Invited by Alfred Gerstl and Josef Falko Loher, about 40 Students of various backgrounds, both Bachelor and Master students, left the ordinary class room for a very special course at the Department of East Asian Studies. Taking the South China Sea Conflict as a real world background scenario, the two members of the Chair of East Asian Economy and Society (EcoS) organised a two day strategic game which simulated a highly complex and dynamic conflict involving main actors to act, react and interact in bi- and multilateral settings. Students were able to gain valuable knowledge about the conflict in focus, its various actors, economic, political and military dimensions.
In addition, by taking over the roles of state and organisational actors as well as individually preparing the sessions with a written actor analysis beforehand, students became experts on the respective actors' interests, aims, reservations and partnerships. The regional focus aside, theories of political science and international relations thus could be put into practical testing. Lastly, beneficial soft skills, like strategic thinking, as well as diplomatic acting and negotiating in complex social settings could be developed, enhanced and playfully tested.
A preparatory meeting three weeks earlier explained the rules and setting of the game as well as introducing participating students to the South China Sea Conflict, before they returned home for their assigned actor analysis. The two days of actual gaming were then opened by Ronald Mitterhofer's presentation on Strategic Thinking and Acting in intercultural negotiations. During the two days, a daily group slot gave the groups time to prepare individual strategies, aims and targets for the following bi- and multilateral negotiations. Supported by external experts groups could consult on issues related to their role.
Participants quickly realised that many of the corresponding tactical measures and prepared concessions were not possible to uphold during these negotiation rounds. Simulating as closely a real world setting as possible given the time and space constraints, some of these negotiations took place during informal coffee breaks and even working lunches. The highlight on both days was the respective afternoon meeting session of the model Asian Regional Forum (ARF) where all state and institutional matters faced each other in an official diplomatic exchange.
Protocol and rituals of such multilateral events had to be upheld while at the same time elected representatives eagerly argued in defence or for the advancement of their actor's goals, targets and alliances. Alliances, a crucial tool to promote the own interests, drafted beforehand suddenly had to hold up on the testing ground that is multilateralism. The two meeting days were concluded by an in depth evaluation and feedback round. Especially the experience and feedback from day one was noticeably integrated into the proceedings of day two, where positions and standings were altered, former passive parties got more active and the game's dynamic picked up recognisably.

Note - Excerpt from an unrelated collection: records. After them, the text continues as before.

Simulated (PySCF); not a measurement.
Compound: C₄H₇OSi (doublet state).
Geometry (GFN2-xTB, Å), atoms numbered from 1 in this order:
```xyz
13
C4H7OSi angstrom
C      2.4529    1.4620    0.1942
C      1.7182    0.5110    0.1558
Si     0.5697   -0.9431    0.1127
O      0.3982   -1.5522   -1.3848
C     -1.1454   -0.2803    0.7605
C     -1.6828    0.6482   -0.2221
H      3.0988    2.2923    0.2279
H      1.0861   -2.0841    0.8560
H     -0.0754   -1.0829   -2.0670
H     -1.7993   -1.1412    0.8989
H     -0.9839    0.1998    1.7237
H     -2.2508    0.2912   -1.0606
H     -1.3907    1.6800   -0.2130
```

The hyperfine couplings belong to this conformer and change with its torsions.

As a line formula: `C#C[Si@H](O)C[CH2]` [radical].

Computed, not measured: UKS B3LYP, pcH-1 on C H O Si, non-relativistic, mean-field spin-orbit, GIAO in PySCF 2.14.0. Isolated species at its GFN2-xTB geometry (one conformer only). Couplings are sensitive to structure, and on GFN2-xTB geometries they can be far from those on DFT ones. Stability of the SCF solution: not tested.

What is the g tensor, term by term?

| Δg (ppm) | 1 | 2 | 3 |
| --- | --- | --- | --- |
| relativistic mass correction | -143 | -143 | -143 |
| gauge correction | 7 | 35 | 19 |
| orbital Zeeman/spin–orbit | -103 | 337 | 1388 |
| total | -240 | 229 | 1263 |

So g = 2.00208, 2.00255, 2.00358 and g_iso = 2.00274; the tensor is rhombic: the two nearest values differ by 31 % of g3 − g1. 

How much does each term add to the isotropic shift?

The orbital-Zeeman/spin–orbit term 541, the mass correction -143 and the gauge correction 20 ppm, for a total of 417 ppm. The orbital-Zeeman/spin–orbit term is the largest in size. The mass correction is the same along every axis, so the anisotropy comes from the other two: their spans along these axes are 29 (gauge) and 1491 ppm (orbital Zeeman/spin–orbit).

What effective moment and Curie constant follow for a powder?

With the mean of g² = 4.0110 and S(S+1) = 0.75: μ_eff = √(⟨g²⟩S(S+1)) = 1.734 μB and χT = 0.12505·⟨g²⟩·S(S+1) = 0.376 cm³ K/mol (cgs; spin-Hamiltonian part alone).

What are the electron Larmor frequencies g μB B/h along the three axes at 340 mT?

As students' identification with their roles intensified, positions were defended more fiercely in some cases, while joint resorts were sought after more willingly in others. In the model resolution, finally, the exact phrasing was discussed on a high level to the last comma until facilitators almost had to cancel due to time constraints. Nevertheless a joint statement was finalised, safeguarding all parties' interest and concluding the two strenuous, challenging and rewarding days of strategic gaming.
Apart from the apparent learnings in regards to international relations and the specific conflict at hand, expertise on the individual actors within the setting and valuable lessons in negotiation strategies and tactics, the strategic game on the South China Sea Conflict also offered a platform for personal contacts and networking as well as a lot of hands-on fun for the eclectic group of students. Despite great achievements in the final negotiations and the passing of a hard-fought model resolution, the most important outcome according to participants' feedback might well have been the realisation that true results can only be attained by consensus and inclusion of all parties involved.